Five guys who have barely seen the practice field, or in some cases have not seen the practice field, could determine Sunday night's outcome:
In Dallas, Roy Williams has not practiced after developing plantar fasciitis. He's been held out all week and the team hopes rest will have him ready to play:
[Williams] did not practice this week after developing a case of plantar fasciitis that caused him to miss practice last Friday. Williams did play in the Pittsburgh game, but Phillips said he wasn't as effective in the second half.
That last line concerns me. Williams had no separation in the second half last week. He was clearly hobbled. Plantar fasciitis can be a hobbling injury. It's very painful, if nothing else. It put Terence Newman on the shelf for weeks last year.
Welcome back, Miles Austin.
-- Ken Hamlin has not practiced all week with an ankle injury. It seems he's out as a precaution, but Dallas needs him anchoring the secondary.
-- Keith Davis has practiced this week, despite having a third-degree sprain of a medial collateral ligament. That's a severe sprain. He has practiced and is expected to play, but at what level?
In New York, WR Domenik Hixon returned to practice yesterday, but coach Tom Coughlin offered only a modest endorsement of his health:
Hixon is "OK," Coughlin said, "but how he gets up tomorrow morning, we don't know." The coach did not expand on Jacobs' situation beyond saying that "he hasn't practiced all week."
He looks as certain as the Cowboys' safeties. He's likely to play, but at what level? He's the Giants deep threat with Plaxico Burress out. He was their best deep threat when Burress was around, averaging 13.9 yards per catch. If he's not himself, New York's vertical game will be questionable.
--Another injury which has escaped discussion is Fred Robbins' bad shoulder. He's missed most of the week with an undetermined shoulder injury and is listed as questionable, meaning he's 50/50.

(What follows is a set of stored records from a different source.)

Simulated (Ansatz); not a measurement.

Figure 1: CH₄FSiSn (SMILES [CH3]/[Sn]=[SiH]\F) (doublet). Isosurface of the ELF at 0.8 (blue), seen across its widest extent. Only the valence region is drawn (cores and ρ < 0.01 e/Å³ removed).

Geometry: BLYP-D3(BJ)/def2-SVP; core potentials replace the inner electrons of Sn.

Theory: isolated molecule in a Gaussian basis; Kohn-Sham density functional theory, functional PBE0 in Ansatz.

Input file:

He'll likely play. Most players listed as questionable do. But at what level? Robbins has six sacks, tied with Mathias Kiwanuka for second on the team. He is to the Giants what Jay Ratliff is to Dallas, the inside force who pushes QBs to the ends.
The Giants front four has 75% of New York's 36 sacks. And that rush line's production has slowed recently. A less-than-healthy Robbins could be a small factor in Dallas' favor.
Right now, it appears Sunday's winner may be the healthiest team. And right now, it's not clear which team can make that claim.